I remember being uncomfortable about the “psionics” in Dungeons and Dragons back when I was a kid. Psychic powers seemed more appropriate in science fiction than fantasy. I mean, we had Mr. Spock’s mind meld in Star Trek, Jedi mind tricks in Star Wars, and telepathy in X-Men. Fantasy was for, well, dungeons and dragons, wizards and magic. But in fact, psychics in the real world are totally fantasy.
Unfortunately, some people find the concept of psychic powers to be more than plausible. They believe in them, and believe in people who claim to have them, giving them money and power over their very souls.
When fantasy is given such power, I have a different term. I call it old-fashioned charlatanism.
Our species has celebrated such liars for centuries, if not forever. Since the rise of science and technology, however, we now have powerful communications media to let them reach wider and wider audiences that are more desperate and more gullible than is healthy around such unscrupulous hucksters.
What recently sparked this train of thought again were the shocking events in Cleveland, Ohio, and the rescue of three young women released from a decade of captivity. One of them, Amanda Berry, was the subject of a prognostication by self-proclaimed psychic Sylvia Browne on the Montel Williams Show back in 2006. Browne, using her psychic powers, told the girl’s mother that she was dead, and the mother died a couple of years later believing that.
This is terrible and disgusting, but it gets worse. She’s done this before, falsely telling parents that a missing boy was dead, when he was later found alive.
This is a morally ugly and terrible thing to do to people. She causes pain to people, lies to people, and makes the world a worse place, by pretending that cold reading tactics and guesses are actual psychic powers.
She’s not the only one. TV shows, networks, and publishers have a reprehensible track record of giving these people a platform and audience. Jonathan Edward’s show Crossing Over on the SciFi Channel and more recently Long Island Medium are a couple of other prominent examples of these modern con artists who exploit desperate, grieving people. We should not enable these evil predators. Sylvia Browne and her ilk are vultures.

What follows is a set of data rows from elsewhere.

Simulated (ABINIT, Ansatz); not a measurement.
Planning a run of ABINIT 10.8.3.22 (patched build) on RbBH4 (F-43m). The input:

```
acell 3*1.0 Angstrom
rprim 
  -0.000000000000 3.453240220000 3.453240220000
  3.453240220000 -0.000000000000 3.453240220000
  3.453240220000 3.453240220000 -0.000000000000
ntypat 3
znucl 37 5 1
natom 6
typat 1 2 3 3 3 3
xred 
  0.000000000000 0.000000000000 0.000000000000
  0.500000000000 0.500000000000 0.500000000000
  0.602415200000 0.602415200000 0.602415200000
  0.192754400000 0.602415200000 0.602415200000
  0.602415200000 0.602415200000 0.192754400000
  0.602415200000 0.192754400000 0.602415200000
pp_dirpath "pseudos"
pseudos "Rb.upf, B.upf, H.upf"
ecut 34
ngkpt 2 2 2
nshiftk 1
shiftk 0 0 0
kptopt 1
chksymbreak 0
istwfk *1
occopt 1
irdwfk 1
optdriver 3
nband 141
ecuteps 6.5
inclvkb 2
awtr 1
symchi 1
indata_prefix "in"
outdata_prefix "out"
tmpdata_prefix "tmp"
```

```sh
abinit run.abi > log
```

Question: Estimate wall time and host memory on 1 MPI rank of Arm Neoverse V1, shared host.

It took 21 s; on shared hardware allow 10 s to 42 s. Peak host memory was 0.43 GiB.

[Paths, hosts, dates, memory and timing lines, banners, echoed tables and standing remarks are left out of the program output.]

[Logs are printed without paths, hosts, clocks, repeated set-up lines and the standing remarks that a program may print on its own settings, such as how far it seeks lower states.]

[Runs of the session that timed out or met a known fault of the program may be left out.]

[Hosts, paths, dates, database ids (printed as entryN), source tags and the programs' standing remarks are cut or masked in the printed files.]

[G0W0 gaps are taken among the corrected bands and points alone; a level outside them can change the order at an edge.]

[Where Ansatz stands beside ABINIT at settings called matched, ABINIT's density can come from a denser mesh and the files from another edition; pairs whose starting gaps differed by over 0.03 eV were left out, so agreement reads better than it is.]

I’m tired of the effort to actively ignore these blights on our society. I respect the rights of people to believe what they want, but I don’t respect all those beliefs. I couldn’t be a moral, scientific, logical person and do otherwise. Let me let James Randi spell it out in this video:
Think about this vulture making obscene amounts of money exploiting desperate, emotional people with missing children or other deeply held concerns. Think about a mother dying thinking her daughter was dead based of unsupported claims of psychic powers when that daughter would someday escape to her freedom. Miss Cleo was a psychic joke that law enforcement took down, but there are more that they should not only stop working with, but denounce and even prosecute when the opportunity arises.
This is not the first time Sylvia Browne has mistakenly told parents that their missing child was dead, but it ought to be the last.